One Year Reflection on This Thing Called Grief
MENTAL HEALTH
I have hesitated sharing this letter for a while now. I've written many versions of it, in my head, on paper, on my phone. I contemplated whether it is even ethical to write about another person's life and loss. To talk about you to people who had no idea you existed before. What if I say something you wouldn't approve of?
But then, there is this thing inside me that convinces me to write. To give voice to all the confusion, sadness, and anger that comes with grief. So maybe I'll bite the bullet and share it anyway, for me, for the remembrance of our friendship, and for others who may be experiencing grief too.
I still remember, vividly, how the news came last May. I woke up to texts from our school friends. Typical me, I went into denial for a couple of hours. Then, coming home from work, I collapsed on the floor and started crying. No, wailing. My chest felt impossibly tight; I still don't know how I got through it. The days that followed were absolute hell. I cried, over and over again. I'm someone who can usually focus at work, but during those days, my only focus was on not breaking down in the middle of a workday. It was a torment.

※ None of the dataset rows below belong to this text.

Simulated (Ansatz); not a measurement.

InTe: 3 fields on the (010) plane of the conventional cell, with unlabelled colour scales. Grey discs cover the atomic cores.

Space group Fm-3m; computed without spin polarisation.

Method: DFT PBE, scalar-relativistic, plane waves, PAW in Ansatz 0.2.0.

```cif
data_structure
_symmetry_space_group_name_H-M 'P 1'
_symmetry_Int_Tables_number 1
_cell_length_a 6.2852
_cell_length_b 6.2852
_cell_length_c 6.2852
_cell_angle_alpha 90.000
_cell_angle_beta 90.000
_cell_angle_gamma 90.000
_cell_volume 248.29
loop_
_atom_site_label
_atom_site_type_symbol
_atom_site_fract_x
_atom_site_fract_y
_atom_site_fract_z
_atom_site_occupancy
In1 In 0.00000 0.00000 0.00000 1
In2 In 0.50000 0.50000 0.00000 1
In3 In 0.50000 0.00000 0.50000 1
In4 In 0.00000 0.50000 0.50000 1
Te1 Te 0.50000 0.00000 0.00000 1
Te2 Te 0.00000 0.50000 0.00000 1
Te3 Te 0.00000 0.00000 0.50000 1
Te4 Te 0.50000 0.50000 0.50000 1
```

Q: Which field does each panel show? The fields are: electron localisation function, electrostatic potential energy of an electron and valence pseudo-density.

About a week after, I noticed you were being talked about less online. The weather was getting warm enough to run outside, and that became my saving grace. I would put music on, so loudly, and run. It was a relief to have a little time away from the self-blaming thoughts. The ones that told me I was not a good friend. That I was a horrible person for having promised to come back home to see you, only to never follow through until it was all too late. That I should have checked in more, called more. That I had been so ignorant of how temporary life is. And that I didn't deserve to feel sorry for myself, or to be unmotivated, because at least I am still here.
I still talked to you, at a frequency far higher than my conversations with God. I told you about my silly heartbreak. About how I was thinking of changing jobs. About actually changing jobs, and so on. I'm not sure why I did that, especially since we hadn't been talking much before all of this. I think I wanted to keep you alive in my head, to make death feel less final. Keeping busy with work helped too. Don't get me wrong, I do love what I spend most of my days doing. The fact that it makes me think of you less is something I am quietly grateful for, even if I wouldn't say it out loud.
Then, a couple of days ago, with May less than a week away, the emptiness and pain came back in full force for the first time in a year. I could feel that lump in my throat and the tightness in my chest, as if I were reliving those early days all over again. And I hate it. I thought they say it gets better. It certainly doesn't feel like it. And maybe that is one more reason I hesitated to write this, because in everything else I write and share, I try to be inspiring and hopeful and positive. I can't do that here, because I haven't figured it out yet. How to heal. How to stop myself from rereading our old messages and spiraling into blame. What if there is no answer? If so, how many more years will it take before I feel okay again? Please, do tell.
What I know for certain is that I still miss you very much. I miss my friend, and I miss the comfort of believing that I could return home after a decade and still find our old lives waiting. I hope you are doing beautifully up there. I wish you were still here.